Sovereign Gold Bond Series III subscription opens: Should you invest
The Reserve Bank of India (RBI) has revealed that the Sovereign Gold Bond (SGB) Scheme Series III for the 2023-2024 fiscal year will be open for subscription from December 18-22. The bonds will be issued to subscribers on December 28. This announcement comes as gold prices experience a significant increase, rising over 10% in 2023, even in a challenging high-interest rate environment.
Pricing and valuation of the bonds
The RBI has set the issue price at Rs. 6,199 per gram of gold. Online subscribers can, however, secure these bonds at a discount of Rs. 50 per gram. The value of these bonds is determined by calculating the simple average of the closing price of gold with 999 purity, as published by the India Bullion and Jewellers Association. This average is based on the closing prices of gold for the three working days before the subscription period begins.

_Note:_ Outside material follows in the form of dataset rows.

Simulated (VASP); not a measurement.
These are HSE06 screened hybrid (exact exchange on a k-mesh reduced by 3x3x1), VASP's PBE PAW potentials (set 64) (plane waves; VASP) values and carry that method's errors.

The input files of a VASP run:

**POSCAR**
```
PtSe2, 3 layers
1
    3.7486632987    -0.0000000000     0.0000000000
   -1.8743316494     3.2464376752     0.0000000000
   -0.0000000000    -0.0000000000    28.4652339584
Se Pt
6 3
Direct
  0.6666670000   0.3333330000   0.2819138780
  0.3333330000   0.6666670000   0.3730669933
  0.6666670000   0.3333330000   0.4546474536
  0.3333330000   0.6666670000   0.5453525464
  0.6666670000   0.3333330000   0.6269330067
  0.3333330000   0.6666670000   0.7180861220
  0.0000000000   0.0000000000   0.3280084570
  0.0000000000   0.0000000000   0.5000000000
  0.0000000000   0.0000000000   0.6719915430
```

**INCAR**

Who can invest and interest rate details
SGBs are available for investment by individuals, Hindu Undivided Families (HUFs), trusts, universities, and charitable institutions classified as residents in India under the Foreign Exchange Management Act, 1999. SGBs provide a fixed interest rate of 2.50% per annum on the initial investment amount, credited semi-annually to the investor's bank account. The minimum investment is one gram, with a maximum subscription limit of 4kg per fiscal year for individual and HUF investors, and 20kg for trusts and similar entities.
Analysts' views on SGB investment
Suresh Shukla, Chief Business Officer at SBI Securities, stated the SGB offers an attractive investment opportunity as it allows investors to diversify their portfolios and benefit from capital appreciation linked to gold prices, without the challenges of physical storage. Harshad Chetanwala, Co-founder of MyWealthGrowth.com, added that over time, gold is expected to generate returns that will likely beat inflation. This makes SGBs one of the best ways to invest in gold at the current time, if held till maturity.